What you need to know about the new state budget

By: and - July 13, 2017 5:00 am


Lawmakers miss opportunities for progress; double down on austerity and trickledown economics

[Editor’s note: In the newest BTC Brief from the North Carolina Budget and Tax Center, veteran state budget experts Cedric Johnson and Alexandra Sirota provide a detailed and damning look into the new 2017-19 budget enacted by state lawmakers over Governor Cooper’s veto on June 28. It’s the kind of document that deserves to be read and shared widely by caring and thinking North Carolinians.]

Introduction

Lawmakers have passed a new state budget that will serve as a roadmap for how North Carolina will operate for the next two years — unfortunately, this roadmap has numerous potholes and an unclear destination. It does not reflect the spending decisions that can drive better economic outcomes or strengthen the connection to opportunity for every community across the state.

Despite a veto of the budget by Gov. Cooper, House and Senate leadership garnered the needed votes to override the veto and approve the budget. Overall spending for the 2018 fiscal year (FY18) — which runs from July 2017 through June 2018 — is a 3.1 percent increase over the prior fiscal year. While this figure is slightly above the arbitrary formula of population plus inflation — which budget writers have used as a flawed guide for determining spending targets — it is insufficient to keep up with the growing cost of delivering public services to the state’s growing population and to make up for ground lost during the Great Recession.

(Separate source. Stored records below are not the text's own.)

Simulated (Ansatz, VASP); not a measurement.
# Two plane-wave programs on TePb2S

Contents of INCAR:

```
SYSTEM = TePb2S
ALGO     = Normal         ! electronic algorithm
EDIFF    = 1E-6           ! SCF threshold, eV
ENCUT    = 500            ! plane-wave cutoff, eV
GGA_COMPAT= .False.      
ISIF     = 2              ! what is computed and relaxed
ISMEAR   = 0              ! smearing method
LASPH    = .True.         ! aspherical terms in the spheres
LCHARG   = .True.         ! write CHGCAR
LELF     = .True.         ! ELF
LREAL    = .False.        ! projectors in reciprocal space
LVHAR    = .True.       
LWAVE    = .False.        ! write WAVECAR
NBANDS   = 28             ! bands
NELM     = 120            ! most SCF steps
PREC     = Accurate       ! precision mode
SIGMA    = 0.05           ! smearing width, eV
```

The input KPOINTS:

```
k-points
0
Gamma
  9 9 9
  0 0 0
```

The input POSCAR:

Under the budget, total state spending for FY18 remains below 2008 pre-recession spending. Furthermore, the new budget marks nine consecutive years that state spending has declined as a share of the state’s economy (see Figure 1).

The austerity budgeting that has defined nearly a decade of North Carolina policymaking is forced by continued tax cuts that have largely benefited the highest income earners in the state and profitable corporations — tax cuts that have reduced the dollars available to make smart public investments. Proponents justify further tax cuts with the claim that they have driven North Carolina’s improving economy. Evidence does not support this false claim, however. North Carolina’s economic recovery has been particularly uneven, with nearly all of the economic gains and job growth going to particular regions of the state and passing over far too many communities.

This reality highlights in no uncertain terms that economic prosperity has not been broadly shared and continued budget cuts to fund costly tax cuts are not the remedy for addressing the needs of communities across the state.

The new budget also fails to prepare for likely federal budget decisions that will have fiscal implications for North Carolina. The state recently experienced what uncertainty at the federal level means for North Carolinians upon learning that only$6.1 million of $930 million in requested federal funds (less than 1 percent) would be provided for disaster and relief efforts to address the aftermath of Hurricane Matthew. Despite this uncertainty and unfortunate reality, the new budget increases reliance on federal dollars to pay for core public investments such as early education and health services. As such, future lawmakers will face the challenge in the future of addressing the needs of a growing state with inadequate resources.

Tax cuts are the elephant in the room that lawmakers fail to acknowledge

The final budget includes a package of tax cuts that reduce available revenue by a total of 528 million over the two-year budget period. However, the full cost of the tax cuts will reduce available annual revenue by around $900 million, and this reality is not included or apparent in the budget because the tax cuts are set to kick in starting January 2019.